From the Georgia Public Policy Foundation:
Then there’s nuclear power. The industry is governed by an enormously expensive and dense regulatory and security framework designed to safeguard the general public. Since the 1978 accident at Three Mile Island and the 2001 terrorist attacks, regulations and licensing have grown increasingly stringent. Despite the advances in safety and security, no new units have begun construction since 1973. Abroad, especially in France and Japan, nuclear energy has flourished.

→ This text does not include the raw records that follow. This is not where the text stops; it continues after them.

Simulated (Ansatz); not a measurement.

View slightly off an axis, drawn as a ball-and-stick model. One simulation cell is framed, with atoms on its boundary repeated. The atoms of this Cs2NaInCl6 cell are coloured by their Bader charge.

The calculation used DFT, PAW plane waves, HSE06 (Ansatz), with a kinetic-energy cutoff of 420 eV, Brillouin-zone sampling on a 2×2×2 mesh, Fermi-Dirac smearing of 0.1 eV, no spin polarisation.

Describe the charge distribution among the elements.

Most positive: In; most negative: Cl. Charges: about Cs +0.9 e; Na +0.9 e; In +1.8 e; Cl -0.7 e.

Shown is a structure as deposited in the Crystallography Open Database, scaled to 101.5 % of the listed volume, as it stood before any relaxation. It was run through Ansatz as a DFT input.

Now, however, several factors favor a nuclear renaissance. The first is President Bush’s approval of the Energy Policy Act of 2005, which includes significant incentives for the industry to expand output:
* Up to $2 billion in cost-overrun support for a maximum of six new plants
* Production tax credit of 1.8 cents per kilowatt-hour (up to $125 million total per year) during the first eight years of operation for the first six megawatts (MW) of capacity $3 billion in research subsidies
* 20-year extension of liability caps for accidents
* Federal loan guarantees for new plant construction
Furthermore, in recent years the Nuclear Regulatory Commission (NRC) has streamlined its licensing processes. No longer can endless appeals and challenges from organizations such as Greenpeace hold up plants indefinitely. A $917 million 2008 budget for the NRC supports new reactor design and project implementation. Then, there are fading memories of Three Mile Island, state incentives for new projects (10 reactors are slated for Texas alone), and popular concern with climate issues.